Most people don't have expensive cameras with detachable lenses, filters, reflectors, and light kits.

You don't need any of that stuff to take great photos.

With food photography booming as it is on the internet these days and cooking culture being so popular, we thought we'd share some tips to help the average shooter with an average camera take great food photos.

Here are ten steps that will improve your food pics.

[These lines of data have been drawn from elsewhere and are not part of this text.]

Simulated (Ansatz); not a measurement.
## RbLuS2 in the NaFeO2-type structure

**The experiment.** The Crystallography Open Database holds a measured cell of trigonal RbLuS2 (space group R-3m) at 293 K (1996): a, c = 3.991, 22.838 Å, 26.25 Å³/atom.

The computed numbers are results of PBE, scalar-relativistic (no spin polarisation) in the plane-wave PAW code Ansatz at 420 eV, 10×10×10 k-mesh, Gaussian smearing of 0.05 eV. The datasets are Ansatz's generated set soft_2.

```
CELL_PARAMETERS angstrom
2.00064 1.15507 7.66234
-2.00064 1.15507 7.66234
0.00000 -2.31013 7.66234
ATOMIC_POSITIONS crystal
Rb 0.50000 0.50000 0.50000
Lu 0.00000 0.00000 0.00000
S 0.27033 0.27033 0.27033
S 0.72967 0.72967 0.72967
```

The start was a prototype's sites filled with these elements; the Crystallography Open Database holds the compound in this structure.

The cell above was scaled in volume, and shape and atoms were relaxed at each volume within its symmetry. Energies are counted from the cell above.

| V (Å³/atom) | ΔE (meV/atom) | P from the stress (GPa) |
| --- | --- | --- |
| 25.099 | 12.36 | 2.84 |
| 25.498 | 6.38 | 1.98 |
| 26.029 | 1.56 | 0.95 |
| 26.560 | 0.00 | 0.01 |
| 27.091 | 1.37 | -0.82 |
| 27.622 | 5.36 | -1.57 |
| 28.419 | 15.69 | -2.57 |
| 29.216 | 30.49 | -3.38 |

All of the following examples were shot with a regular $200-or-less point-and-shoot camera on almost fully automatic settings with limited image optimization...


10. Shoot In White Light
Color is a defining characteristic in how we perceive food. Getting it wrong can make even the best meal look horrible. Digital cameras love fluorescent white light. It's usually not found in dining rooms. Look for it in kitchens. Be aware of any shadows you cast on your subject and keep them out of the shot. Leave your camera set to auto (turn off its flash though), and let its manufactured brain do its job. Given a clean white light source most cameras will return a true to life color image. 

9. Be A Flasher

If the room is dark and mood-lit like most restaurants are at dinner you will want to use your camera's flash. A lot of people say not to shoot food with flash but they're wrong. It has a signature look of superexposed whites, but it looks cool and the colors have a better chance of coming out right. It is good to back up about 6 to 8 inches from your subject as the closer you get, the greater the overexposure. Also consider the reflective nature of most plates and that they can negatively impact an image if the light you shoot at them bounces directly back into the lens. Angle accordingly.


8. Focus, Focus, Focus
Set your camera to automatic focus. Manual focus on most regular digital cameras sucks anyways and isn't a great feature. But you still have to know how to use the auto focus. Before you take your picture, press half way down on the shutter button, that's the button you take the picture with. On most cameras a green box or boxes will appear around the points of focus. This is called "locking focus." Once you have locked focus and are satisfied with composition press the shutter the rest of the way down. Many blurry pictures can be avoided by this simple action. So, lock focus, keep your hand steady, shoot the picture, and don't begin moving your hand before you finish snapping the picture.

7. Macro Is Cool

Food looks cool up close. Macro is a function by which you can get closer than normal to your subject and still be able to lock focus. Most regular point and shoot digital cameras in the $100 dollars and up price range come with Macro. You can usually find macro as a button or setting on your camera that looks like a small flower. Find out if your camera has it and how to turn it on. Now you can get within about an inch or two of your subject and still create a focused image. If you don't like what your camera has decided to focus on, release the shutter button and try again.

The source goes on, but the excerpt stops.